## Password Security

### June 8th, 2016

**Password Strength and Your Password Security Policy**

Much has been written about the strength of passwords and what your organization’s password security policy should be. Instead of a one-size-fits-all solution, I think each individual situation needs to be looked at in context AND looked at from the perspective of the user who, in the end, may be the weakest link in the security chain.

To get started, we need to understand password strength. Wikipedia defines Password strength as a measure of the effectiveness of a password to withstand guessing or brute-force-attacks. It estimates the number of guesses required, on average, to identify the password of a user. Password strength then is a function of length, complexity and unpredictability.

Password strength is usually measured in bits of entropy. Entropy is the base-2 logarithm number of guesses needed to find, with certainty, a password. As an example, a password with 10 bits of entropy would require 2^{10} attempts to exhaust all possibilities using a brute force attack. Adding one bit of entropy doubles the number of guesses required. However, on average, it only takes half of the possible guesses to obtain the password.

A mathematical formula can be used to calculate the bits of entropy, per symbol, based on the symbol set used.

For example, here is a chart from: http://study.ncmco.us/password-entropy-chart, licensed under https://creativecommons.org/licenses/by/3.0/ and shows the bits of entropy, per symbol, of varying symbol sets.

Using this chart, we can see that a 10 symbol length password using Case insensitive Latin alphabet will have 47 bits of entropy (4.7 x 10).

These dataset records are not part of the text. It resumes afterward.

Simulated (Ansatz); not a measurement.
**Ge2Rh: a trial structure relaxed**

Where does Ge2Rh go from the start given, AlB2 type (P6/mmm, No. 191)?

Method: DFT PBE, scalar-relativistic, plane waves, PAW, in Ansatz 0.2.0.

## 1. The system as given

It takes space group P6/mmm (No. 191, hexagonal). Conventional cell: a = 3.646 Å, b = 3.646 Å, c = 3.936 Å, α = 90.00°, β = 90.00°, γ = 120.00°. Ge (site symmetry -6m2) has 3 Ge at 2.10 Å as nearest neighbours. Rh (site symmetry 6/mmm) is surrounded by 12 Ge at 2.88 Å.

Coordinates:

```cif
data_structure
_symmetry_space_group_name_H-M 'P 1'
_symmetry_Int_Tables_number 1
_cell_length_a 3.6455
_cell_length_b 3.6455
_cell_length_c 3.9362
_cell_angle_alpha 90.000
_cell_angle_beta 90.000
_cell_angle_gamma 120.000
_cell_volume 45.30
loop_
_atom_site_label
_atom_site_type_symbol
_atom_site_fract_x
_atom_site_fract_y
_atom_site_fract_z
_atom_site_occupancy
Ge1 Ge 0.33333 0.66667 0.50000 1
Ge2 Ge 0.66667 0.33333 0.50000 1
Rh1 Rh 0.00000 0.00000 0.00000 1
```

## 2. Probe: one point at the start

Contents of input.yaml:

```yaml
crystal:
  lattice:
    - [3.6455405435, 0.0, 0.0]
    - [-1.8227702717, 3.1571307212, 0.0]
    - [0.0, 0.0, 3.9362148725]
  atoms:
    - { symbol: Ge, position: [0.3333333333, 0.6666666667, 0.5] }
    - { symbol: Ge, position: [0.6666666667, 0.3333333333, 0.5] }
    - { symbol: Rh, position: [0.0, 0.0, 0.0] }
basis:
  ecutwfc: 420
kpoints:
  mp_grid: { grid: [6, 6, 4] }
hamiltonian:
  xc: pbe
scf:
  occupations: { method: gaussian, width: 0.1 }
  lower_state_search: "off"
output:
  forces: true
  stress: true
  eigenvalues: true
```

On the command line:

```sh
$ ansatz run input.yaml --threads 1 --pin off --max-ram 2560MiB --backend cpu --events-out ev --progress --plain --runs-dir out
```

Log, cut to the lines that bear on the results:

**Size Matters** – When I look at this, the point I take away is that the length of a password is more important than the character set. In fact, the draft specification for Special Publication 800-63-3: Digital Authentication Guidelines recommends a minimum of 8 characters and should allow a maximum of 64. A common approach is to use passphrases, allowing all common punctuation and any language to improve usability and increase complexity. Georgia Tech researchers, in a 2010 report, recommended use of a 12-character password, which in using Case insensitive Latin alphabet would give 56 bits of entropy.

**Rate of Guessing Matters More** – However, the rate at which an attacker can submit guessed passwords to the system is probably the most important factor in determining system security. In an offline environment, computer clusters such as a specialized five-server system using virtualization software and 25 AMD Radeon graphics cards can achieve 350 billion guesses per second. . Yet, that is not the model you will normally see in a web environment. In a web or server environment you could see 1, 10, 100 or maybe 1000 guesses a second. At 1000 guesses per second, the guaranteed time of password crack for 38 bits of entropy would be 8.7 years or an average time of crack of 4.4 years as can be seen in this chart.

This corresponds to an 8 character lowercase password. Increasing the minimum length to 10 characters would increase the guaranteed time to crack to 8.7 millennia (of course, on the other hand, a lucky guess could result in the correct password on the first try).

There are different techniques used in off-line password cracking of encrypted passwords. I haven’t covered those here, but I will cover some additional security measures system administrators should take to improve security to prevent access to the set of encrypted passwords in a later post.

When attempting to secure systems from brute-force attacks, the take-aways are that longer passwords and rate limited systems are the methods that significantly decrease password cracking vulnerability. Even more secure are the systems that impose some sort of time-out after a given number of failed attempts. If you can implement these, you’ve taken great first steps to secure against brute-force attacks.